Role: UX Strategy, Visual design
Hotwire’s mWeb product for Car and Hotel accounted for 15% of revenue - while the iOS and Android platforms netted a modest 8% and 7% each in spite of sizeable teams behind them.
For being the bread winners, the Mobile Web products for Car and Hotel were sorely outdated.
Why so?
The big debate within Hotwire's product team was whether to optimize our way forward with small, iterative tests, or leap big with expensive, innovative ideas.
Optimization had won out. Small, rapid deployments gave us copious learnings at low risk, but at the expense of big, blue-skies innovation. Our mobile web app reflected this - optimal from a revenue perspective, but terribly dated as an experience.
“Love the deals I get through Hotwire on my phone, but don’t feel confident about the mobile site. Looks like it is from the 1990s.”
Ouch!
Comments like these had me chafing for a chance to redesign
the mobile site.
Into these doldrums, a new product manager - Pauline Marol breezed in. Pauline’s an expert in optimization using Optimizely – a service for web apps that rapidly iterates through dozens of A/B tests simultaneously.
And Pauline was also laser focused on the overall user experience. In a single decisive meeting, she decided it was worth the time and risk - “let’s make it work well and look good.”
This was to be the first big redesign for the mobile web product in years. Pauline and I drew up the goals and limitations of this redesign.
I started with an informal heuristic analysis of the existing product and benchmarked against the competition. This is one of my favorite parts of the design process.
Screen-by-screen analysis of experience and legibility problems
Benchmarking the usual suspects – CarRentals, Orbitz, Priceline, Hipmunk.
Eliminate noise for maximum legibility – unhelpful information, legalese, gradient backgrounds, drop-shadows, decoration.
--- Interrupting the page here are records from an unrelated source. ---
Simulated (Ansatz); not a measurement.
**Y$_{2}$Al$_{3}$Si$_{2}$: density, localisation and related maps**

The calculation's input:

Amplify the most important information – price per day, total price, car type / hotel, category. Use icons to clarify and separate content.
When Windows 7 started to pioneer the use of stark typography as the primary UI element, I took note. And this blog post by Intercom urged the use of cards as a content design format, it sealed the deal. In late 2013, I proposed that our Hotwire site embrace Cards as the underlying structure for all our products. Some of my early explorations are below.
Early sketches exploring hierarchy and layout of critical information.
Wireframes based on above sketches helped me see through the design.
The early designs exhibited a generous amount of white space. However the added height limited the number of results displayed on screen.
The final proposal used the card format with lots of negative space and some of the principles borrowed from flat/minimalist design to allow maximum legibility and eye relief. Generous amounts of padding and margins allowed me to keep away from drawing dividing lines between information.
Iterations were always checked on handset using InVision for evaluation by team
The design was met warmly by Jessica Schnepf - our UX Design director.
"This is a huge improvement over the current design - on every front - legibility and layout. However, I feel that we can nudge this design even further and take it closer to our iOS product. Try aligning with the brand more closely."
In response, Pauline and I insisted that we should not slavishly follow iOS and Android styles and instead, we should give mWeb it's own look-and-feel. However, the decision by Jessica outweighed ours, and I went back to re-align. The end result actually looked even better.
Not featured here: tons of tweaking after feedback from cube-mates, manager, product owners. All using InVision as a collaborative platform.
In November 2014, the mWeb designs started to roll out in a slew of A/B tests via Optimizely platform. It would be a several weeks of nervous waiting for paying customers to decide our fate.
The results slowly rolled in by late 2014, and they were positive. It was not a massive boost as I secretly hoped, but enough for customers and industry to take notice.
For her stellar work in shepherding this complex rollout, Pauline was recognized by Optimizely in their annual award for outstanding improvements to a product.
For me, this comment from a customer was sufficient validation.
Love the new clean uncluttered look for car reservations on mobile!
In the debate about Innovate vs Optimize, this effort was a resounding win for Innovation. As a UX team, we proved that taking big leaps was not risky if based on solid UX principles.
Main problems were legibility and info cohesion.